Time To Halt Illegal Mining For Potable Water - GWCL

The Ghana Water Company Limited (GWCL) has called for stringent and timely measures to halt the activities of illegal mining (galamsey) which continue to deplete raw water resources across the country.

According to the company, illegal mining is having critical impact on operational cost due to increased turbidity levels as well as the quality of water supply in the country.

Mr John Eric Kwofie, Central Regional Production Manager of GWCL, who made the call at the celebration of this year’s World Water Day in the Region, said most of the company’s treatment plants might be forced to shut down in future if the activities of illegal miners continued.

World Water Day was instituted by the United Nations (UN) at a summit on Environment and Development in Rio de Janeiro, Brazil in 1992 to draw world leader’s attention to the need to protect water bodies.

The theme for this year’s celebration was: “Water and waste water,” and it was attended by students from senior and junior high schools within the Mfantseman Municipality as well as the public.
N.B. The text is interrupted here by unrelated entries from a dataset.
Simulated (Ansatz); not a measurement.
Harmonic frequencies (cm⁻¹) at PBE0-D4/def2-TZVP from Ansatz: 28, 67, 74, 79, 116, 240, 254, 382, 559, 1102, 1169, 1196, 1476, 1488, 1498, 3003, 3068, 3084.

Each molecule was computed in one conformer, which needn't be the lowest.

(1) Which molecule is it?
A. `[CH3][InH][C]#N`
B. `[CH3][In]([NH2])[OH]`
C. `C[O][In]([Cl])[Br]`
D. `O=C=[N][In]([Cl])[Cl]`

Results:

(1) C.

“Overall operational cost for the Region keeps increasing due to rising repair and maintenance of our raw water pumps mainly due to this galamsey activities.

“Let me say that if timely measures are not taken to halt this canker, most of our treatment plants in the Region and the nation as a whole may be forced to shut down in the near future,” Mr Kwofie added.

Mr Kwofie also mentioned prolonged farming activities along water bodies, discharge of waste into water bodies, climate change and sand winning activities as some of the factors responsible for reduction in water supply
He has called on communities living near water bodies to protect them for posterity.

He urged the Water Resources Commission to speed up work on the implementation of the buffer zone policy while activities of the National Task Force be strengthened to deal with the issue.

Mr Kwofie noted that though water was fundamentally important to human survival, more than 80 per cent of waste water generated in the society was released back to the ecosystem without being reused.

He said waste water did not only harm and polluted the environment but presented a health hazard to billions of people around the world and called for effective waste water management to improve lives and the environment.

He gave the assurance that the consumers and the public that GWCL would continue to collaborate with the relevant stakeholders to manage the existing raw water resources of the Region to provide potable water at all times.